Mon, 18 Feb 2002

Age 'does not count' in picking military boss

The Jakarta Post, Jakarta

Coordinating Minister for Political and Security Affairs Susilo Bambang Yudhoyono said on Sunday that age did not matter in the selection of the Indonesian Military (TNI) chief.

Susilo said that it was quite a normal practice for the President to extend a candidate's service beyond his or her retirement date "when the country was in need".

"According to the law, an officer's period of service can be extended by the President if the country needs the officer to lead the military. The President considers many aspects ... but age is not the deciding factor in the selection of the new TNI chief," Susilo said.

The Defense Law passed by the House of Representatives last November restricts the candidates for TNI chief to those with experience as a chief of staff.

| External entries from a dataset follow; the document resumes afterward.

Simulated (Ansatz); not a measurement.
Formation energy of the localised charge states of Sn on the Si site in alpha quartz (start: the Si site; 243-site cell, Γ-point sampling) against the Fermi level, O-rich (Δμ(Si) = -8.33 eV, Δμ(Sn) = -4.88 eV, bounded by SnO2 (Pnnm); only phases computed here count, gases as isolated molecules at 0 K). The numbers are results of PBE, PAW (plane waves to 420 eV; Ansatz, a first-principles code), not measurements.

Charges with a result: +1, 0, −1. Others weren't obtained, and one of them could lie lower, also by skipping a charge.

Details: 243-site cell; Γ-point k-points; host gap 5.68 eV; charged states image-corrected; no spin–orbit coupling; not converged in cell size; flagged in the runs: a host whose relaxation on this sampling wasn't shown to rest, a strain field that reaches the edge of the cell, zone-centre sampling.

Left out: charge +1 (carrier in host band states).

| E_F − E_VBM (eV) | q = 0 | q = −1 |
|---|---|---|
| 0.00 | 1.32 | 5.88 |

Of the four candidates eligible for the TNI top job, Army Chief of Staff Gen. Endriartono Sutarto will reach mandatory retirement age this April. His predecessor Gen. Tyasno Sudarto and Air Force Chief of Staff Air Marshal Hanafie Asnan will only retire next year, while Navy Chief of Staff Adm. Indroko Sastrowiryono has had his service extended by a year.

Susilo also stressed that the agreement to rotate the highest TNI position between the three military forces would not be applied strictly.

"Rotation will be taken into consideration, but the quality and readiness of the respective military force is also important. The rotation does not necessarily mean that the Air Force must take over from the Navy. The post could go to the Army before the Air Force," he said.

Rotation of the top position in the military began under the administration of former president Abdurrahman Wahid in 1999, with the Navy being awarded the post through Adm. Widodo AS. If the system were to be consistently applied, it would now be the turn of the Air Force to get the top job.

In the past, the position was a quasi preserve of the Army.

Susilo said President Megawati Soekarnoputri was coming closer to submitting TNI chief candidates to the House of Representatives in the near future. The much-awaited change of guard in the military would follow the latest TNI reshuffle which affected 118 officers.

Rights activists saw the reshuffle, which was announced on Friday evening, as an obstacle for the inquiry established by the National Commission on Human Rights (Komnas HAM) into three incidents in 1998 and 1999 here that killed dozens of students and civilians.

Usman Hamid of the Commission on Missing Persons and Victims of Violence (Kontras) told the Post on Sunday that the reshuffle would discourage the inquiry's attempts to bring in military officers allegedly involved in the incidents for questioning.

He was specifically referring to Maj. Gen, Sjafrie Sjamsoeddin, who has been named the new TNI spokesman replacing Rear Air Marshal Graito Usodo.

"How could the inquiry continue its work when one of the officers being summoned for questioning now holds the strategic position as spokesman for the military?" asked Usman, a member of the Commission of Inquiry into Human Rights Violations (KPP HAM) for the Trisakti, Semanggi I and Semanggi II incidents.

But military observer Kusnanto Anggoro of the Centre for Strategic and International Studies (CSIS) said that the appointment of Sjafrie as the TNI spokesman had nothing to do with the widely hailed internal reform in the TNI or its stance on human rights issues.

Kusnanto said that with or without Sjafrie's comeback to the public spotlight after almost four years of absence, the military's internal reform program had already come to a standstill.

"I guess the appointment of Sjafrie to the position is merely aimed at giving him lighter tasks rather than assigning him to intelligence work," Kusnanto told The Jakarta Post on Sunday.

He said the public could not blame the military for its lack of accountability over past human rights violations as the House of Representatives itself had blocked the efforts to bring rights abuse perpetrators to justice.

The House said last year the three incidents were not classified as gross human rights violations.